Palm oil industry looks to lessen carbon footprint tied to decaying trunks


The experimental plant in the Malaysian town of Kluang mulches palm trunks into amber fibers. (Photo by Fumika Sato)

KUALA LUMPUR -- Japanese and Malaysian researchers are testing a process to turn felled palm trees into biomass that serves as a renewable source of energy.

The trunks of felled palm trees are arranged in stacks at a demonstration plant in Kluang, a town in southern Malaysia. The trunks, when fed into a machine, are reduced to heaps of moist, amber fiber within seconds.

The palm trees are easy to mulch because their elevated water content softens the wood. The fibers are later washed, dried and converted into small, cylindrical fuel pellets.

The plant also makes use of the liquid wrung out of fibers after they are washed. The liquid contains sap that is recycled into pellets.

Palm trees are 70% to 80% water, meaning they yield large quantities of sap. Because palm sap has sugar content, it can be recycled into fertilizer or sustainable aviation fuel, the plant's representatives say.

The palm tree biomass project was selected in 2018 for a sustainable development research program backed by the Japan Science and Technology Agency and the Japan International Cooperation Agency.

The project is led by Akihiko Kosugi of the Japan International Research Center for Agricultural Sciences (JIRCAS). Japanese universities and businesses, such as engineering firm IHI, are participating along with Malaysia's government and the Universiti Sains Malaysia, a major research university.

Palm oil, used in various food products and daily necessities, is the world's most heavily consumed vegetable-derived oil. Indonesia and Malaysia produce about 80% of the global volume.

But the expansion of palm groves has been blamed for the destruction of forests. Turning palm oil production into an environmentally sustainable industry has become a pressing issue.


Mulched palm trunks are treated and turned into fuel pellets. (Photo by Fumika Sato)

A palm tree decreases its yield after 25 years or so, necessitating replanting. When old palm trees are felled, they are usually left to decompose under the belief that they would fertilize the soil.

But research shows that felled palm trees become breeding grounds for termites, as well as other insects and fungi, Kosugi said.

"We now know they produce methane and other greenhouse gases," the researcher said.

Tens of millions of palm trees are felled and abandoned each year in Malaysia. Each tonne of palm tree trunk that is cut down produces 1.3 tonnes of greenhouse gases, Kosugi said.

Recycling old palm trees would reduce greenhouse gas emissions.

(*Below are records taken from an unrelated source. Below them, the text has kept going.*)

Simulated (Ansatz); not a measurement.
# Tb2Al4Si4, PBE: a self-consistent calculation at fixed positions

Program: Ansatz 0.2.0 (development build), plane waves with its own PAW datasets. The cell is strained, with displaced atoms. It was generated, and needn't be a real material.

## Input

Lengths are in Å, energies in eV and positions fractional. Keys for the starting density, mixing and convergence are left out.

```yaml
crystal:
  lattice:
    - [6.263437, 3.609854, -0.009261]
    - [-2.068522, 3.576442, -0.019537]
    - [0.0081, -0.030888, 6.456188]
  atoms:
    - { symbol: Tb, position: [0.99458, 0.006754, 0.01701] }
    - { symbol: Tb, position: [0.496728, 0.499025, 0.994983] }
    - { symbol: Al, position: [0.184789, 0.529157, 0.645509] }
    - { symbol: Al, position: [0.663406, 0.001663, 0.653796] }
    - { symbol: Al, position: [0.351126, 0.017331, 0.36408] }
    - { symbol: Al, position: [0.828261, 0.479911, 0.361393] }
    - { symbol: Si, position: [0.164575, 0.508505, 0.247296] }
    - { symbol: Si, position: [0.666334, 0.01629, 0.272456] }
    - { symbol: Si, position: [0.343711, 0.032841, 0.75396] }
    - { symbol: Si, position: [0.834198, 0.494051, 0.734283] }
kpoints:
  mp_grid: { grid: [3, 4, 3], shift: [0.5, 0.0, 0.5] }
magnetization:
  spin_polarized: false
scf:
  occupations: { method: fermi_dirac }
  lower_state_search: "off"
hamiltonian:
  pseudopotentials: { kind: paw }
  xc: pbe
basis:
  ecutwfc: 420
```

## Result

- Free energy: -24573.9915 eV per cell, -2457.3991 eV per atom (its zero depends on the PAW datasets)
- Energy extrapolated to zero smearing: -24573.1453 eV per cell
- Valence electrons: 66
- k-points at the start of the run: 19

Palm waste is being looked at as a source of biomass for producing energy. But impurities in palm waste can damage boilers or cause fires.

"It's critical to remove impurities," said Sudesh Kumar, biotechnology professor at the Universiti Sains Malaysia.

The Kluang plant removes the impurities, pulverizes long fibers into powder and compresses the dust into homogenous pellets.

Palm waste also can be recycled into material for making furniture. Panasonic Holdings subsidiary Panasonic Housing Solutions has developed a production process for making wooden boards out of dead palm trunks.

Production is still in the testing phase, but Panasonic Housing Solutions is providing 15 furniture makers with the boards. Beds and other furniture made from palm trunks have been sold in Japan since 2022.


Panasonic Housing Solutions makes wood boards from old palm trees. (Panasonic Housing Solutions)

"We're considering using [recycled palm trees] as construction material in the future," a Panasonic Housing Solutions representative said.

For the Kluang plant project, the question remains whether recycling old palm trees into fuel will become profitable.

To reduce the expense of delivering palm trunks to recycling plants, one idea is to approach businesses that run both palm groves and oil extraction facilities with a deal to dispose of waste in exchange for no-cost supplies of felled palm trees.

This arrangement might work in Sarawak, a Malaysian state that has many integrated palm groves and processing plants. Nissin Shoji, a Japanese corporate partner on the project, plans to build a recycling plant in Sarawak.

Palm tree trunks are "an attractive commodity in terms of securing fuel and reducing greenhouse gases," a Nissin Shoji representative said.

The Kluang project is due to end next year, though JIRCAS formed a new company in 2022 to continue the operation. Kosugi serves as the president.